I’m intrigued. On either side of me is wilderness. We’re moving along a narrow forest path, approaching a checkpoint. In front of a wooden bridge, over a forest river, there’s a traffic control barrier with a big padlock. I’m told that only a few employees at the reserve have keys. Among them are researchers who conduct their studies here without disturbing forest inhabitants. The reserve, where nature evolves according to its special laws, poses many surprises to scientists. For instance, entomologists have discovered several new beetle species, unknown before. One has been named after researcher Alexander Lukashuk, who discovered it. Not so long ago, Polish specialists (researchers from various countries often come to the reserve) also discovered several species, new both for the reserve and for Belarus.

“The forest is fantastic, holding so many mysteries,” asserts the Director of the reserve. “It’s hard to believe, but more than twenty wild orchid species grow here, including the very rare Lady’s Slipper. Recently, yet another orchid was found, unique for Belarus: Ophrys insectifera, the fly orchid. It’s incredibly beautiful, resembling a butterfly. There are also predator plants, such as sundew, trapping flies and mosquitos. Tourists can see all this walking along the eco-path. We have an array of guided tours, but non-supervised visiting of the forest isn’t allowed. It’s even forbidden to stop along the part of the motorway linking Minsk and Vitebsk that runs through the reserve (for about 20km).”

This is, of course, very interesting, but where are the bears that tourists from various corners of the world yearn to see, just waiting for a signal from Berezinsky Reserve to head for a ‘bear trip’?

“We’re the only place in the country that has organised bear watching in the wild,” my guides tell me. “Specialists say that such tours are only arranged in a handful of places worldwide. Last year, we tested a special observation platform, from which we guarantee seeing a bear. This year, we’ve received about twenty requests from tourists and professional photographers. Regrettably, we can’t expand the ‘audience’, as this isn’t a zoo, and animals shouldn’t be disturbed too often. How do we attract bears to arrive at the right place at the right time? It’s a secret, but a whole number of factors are important. Many have tried, but only we have succeeded.”

“Here’s the watch tower over the windfall. A storm broke many trees, leaving some lying on the ground, and others broken in the middle. Some are torn from the ground by the root. The forest is starting to recover, but birches and aspens are growing instead of coniferous trees. These wilds are impassable even for elks, but it’s a perfect location for bear dens. The raspberries they like so much abound here,” my guides reveal.

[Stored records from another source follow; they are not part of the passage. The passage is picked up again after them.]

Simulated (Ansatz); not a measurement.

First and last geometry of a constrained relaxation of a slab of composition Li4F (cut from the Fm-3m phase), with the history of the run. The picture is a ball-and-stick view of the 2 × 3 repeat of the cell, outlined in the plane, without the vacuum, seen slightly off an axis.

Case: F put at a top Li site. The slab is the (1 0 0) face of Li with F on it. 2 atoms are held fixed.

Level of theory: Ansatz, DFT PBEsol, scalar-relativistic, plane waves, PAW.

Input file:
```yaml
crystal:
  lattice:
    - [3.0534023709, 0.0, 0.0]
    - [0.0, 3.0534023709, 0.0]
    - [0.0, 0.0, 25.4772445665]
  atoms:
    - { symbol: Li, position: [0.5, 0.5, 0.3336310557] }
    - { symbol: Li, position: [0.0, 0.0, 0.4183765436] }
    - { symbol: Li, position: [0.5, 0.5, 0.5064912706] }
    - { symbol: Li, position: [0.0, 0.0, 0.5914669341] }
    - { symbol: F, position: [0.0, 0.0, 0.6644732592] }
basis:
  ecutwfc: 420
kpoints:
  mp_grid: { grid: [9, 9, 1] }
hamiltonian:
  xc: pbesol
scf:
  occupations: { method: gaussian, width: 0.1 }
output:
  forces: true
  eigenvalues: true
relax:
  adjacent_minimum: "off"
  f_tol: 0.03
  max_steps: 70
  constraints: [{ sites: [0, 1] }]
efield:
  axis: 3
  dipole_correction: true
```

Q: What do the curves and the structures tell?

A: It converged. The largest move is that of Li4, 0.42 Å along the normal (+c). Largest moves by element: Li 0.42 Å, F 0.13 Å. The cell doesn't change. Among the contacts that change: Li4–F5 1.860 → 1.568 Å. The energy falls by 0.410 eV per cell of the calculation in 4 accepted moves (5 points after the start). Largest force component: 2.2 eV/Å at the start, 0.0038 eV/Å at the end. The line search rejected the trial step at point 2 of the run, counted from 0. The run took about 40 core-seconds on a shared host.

Senior researcher and entomologist Alexander Lukashuk preparing for new discoveries

We ride further, and I find that the deep forest ends. We enter Postrezhye. Once, long ago, a village stood here. It was devastated twice. During the war, the Nazis burnt it down, together with sixty inhabitants. Later, it was rebuilt but, in 1979, the area was awarded the status of a biosphere reserve, and economic activities were banned at the heart of it. Postrezhye dwellers had to move away. Now, only apple orchards remain, wild, ghost-like outlines of former estates.

An unusual log house towers above: a bear-watching platform. Regrettably, there’s no sense watching for them at noon. They come to feed from the field planted especially for them at dawn and dusk. However, I can view the surroundings from a height.

“A she-bear with three cubs is our main star,” says Alexey. “Tasty apples grow here and, last autumn, I saw, with my own eyes, a cub climbing the apple tree and banging it, to get the apples to fall onto the ground, like a naughty boy. He threw fruit down to where his mother and two more cubs were standing. They picked it up and gobbled the apples down. Later, after ‘dessert’, they came to feed on the crops. All were standing on two paws, watching the territory. It was an adrenaline rush to observe.”

I wish I could see it myself.

“All right, let’s walk along the bear path, at least you’ll see the prints,” Mr. Prokoshin replies, seeing my thirsty look.

I eagerly agree but, after a few minutes, I feel too weary. The horse-flies here, in this realm of primeval nature, are huge, buzzing into my hair in large clouds. If I stop, enormous red ants creep into my open-toed shoes.

Alexey tells me, “Our forest flies are aggressive. Let’s ride towards the edge of the reserve, and we’ll show you Umka.”

Smart Umka bear first soaks the bread and only then eats it

Umka is a domesticated four-year-old she-bear. She’s such a beauty! She moves about her enclosure, eating oranges, throwing the peel towards the gate. She doesn’t pay attention to visitors. Having enjoyed her fruit, she switches to a more substantial meal. At one end of the enclosure is a bowl of bread; a bowl filled with water is at the opposite end. Umka picks a loaf of bread with her claw and then takes it to the water bucket, where she first soaks the bread, then eats it. If the loaf dissolves, she collects the pieces out of the water, using her paw as a scoop. After do so with the first loaf, she repeats again with the next. Alexey knows that it’s impossible to resist the beauty of the bear.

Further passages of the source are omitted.